“I think I always desired to come to DePauw,” the 44th Vice President of the United States said to a crowd of just over 800 in DePauw University’s Kresge Auditorium. “It’s a great school and it’s great to be home. Every time you come back you go back through memory lane. The longer you’re away from it the more you’ll yearn for it.”
Quayle, a 1969 DePauw graduate, talked politics, his rise to the vice presidency and the value of a liberal arts education during his 2 hour conversation with students and communications professor and fellow DePauw alum, Jeffery McCall.
“The liberal arts education exposes you to life,” the former vice-president said. “It’s what you learn in the classroom, but it’s also what you learn outside of the classroom.

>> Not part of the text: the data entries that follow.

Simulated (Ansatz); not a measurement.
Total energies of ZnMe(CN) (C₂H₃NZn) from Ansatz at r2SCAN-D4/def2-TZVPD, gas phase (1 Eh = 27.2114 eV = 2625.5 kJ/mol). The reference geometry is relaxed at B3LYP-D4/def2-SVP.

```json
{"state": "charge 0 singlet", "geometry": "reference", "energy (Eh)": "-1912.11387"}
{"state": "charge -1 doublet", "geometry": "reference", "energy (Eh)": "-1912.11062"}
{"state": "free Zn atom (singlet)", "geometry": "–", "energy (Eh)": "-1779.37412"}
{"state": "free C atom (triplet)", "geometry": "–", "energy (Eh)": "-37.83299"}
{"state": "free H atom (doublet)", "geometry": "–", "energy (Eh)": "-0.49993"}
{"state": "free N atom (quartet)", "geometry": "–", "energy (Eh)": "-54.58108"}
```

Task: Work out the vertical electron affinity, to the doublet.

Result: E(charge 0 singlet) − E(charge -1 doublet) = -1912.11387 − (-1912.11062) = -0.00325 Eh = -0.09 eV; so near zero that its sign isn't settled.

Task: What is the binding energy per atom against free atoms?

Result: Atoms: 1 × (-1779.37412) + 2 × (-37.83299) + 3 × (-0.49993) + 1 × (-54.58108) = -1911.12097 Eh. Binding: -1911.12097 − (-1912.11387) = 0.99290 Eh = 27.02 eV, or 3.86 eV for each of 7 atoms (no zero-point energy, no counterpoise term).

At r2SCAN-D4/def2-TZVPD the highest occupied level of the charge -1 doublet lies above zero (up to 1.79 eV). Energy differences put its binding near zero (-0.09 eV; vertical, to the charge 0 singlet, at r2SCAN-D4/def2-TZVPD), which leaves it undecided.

Quayle said his rise to the white house, “all started at DePauw.” “When you see fellow alums, you always say ‘it all began at DePauw’ and it does all begin at DePauw. You can talk about where you were born, where you went to high school, but it’s where you went to college, and this is going to stick with you the rest of your life. You’re going to be amazed at the rewards you’re going to have after having gone to this great university.”
After his graduation from DePauw, Quayle attended law school, worked in a few public offices for the state and at age 27 he won a seat in US House of Representatives. Soon after at 33, he was elected to his Senate seat, which would serve as his launch pad to the White House.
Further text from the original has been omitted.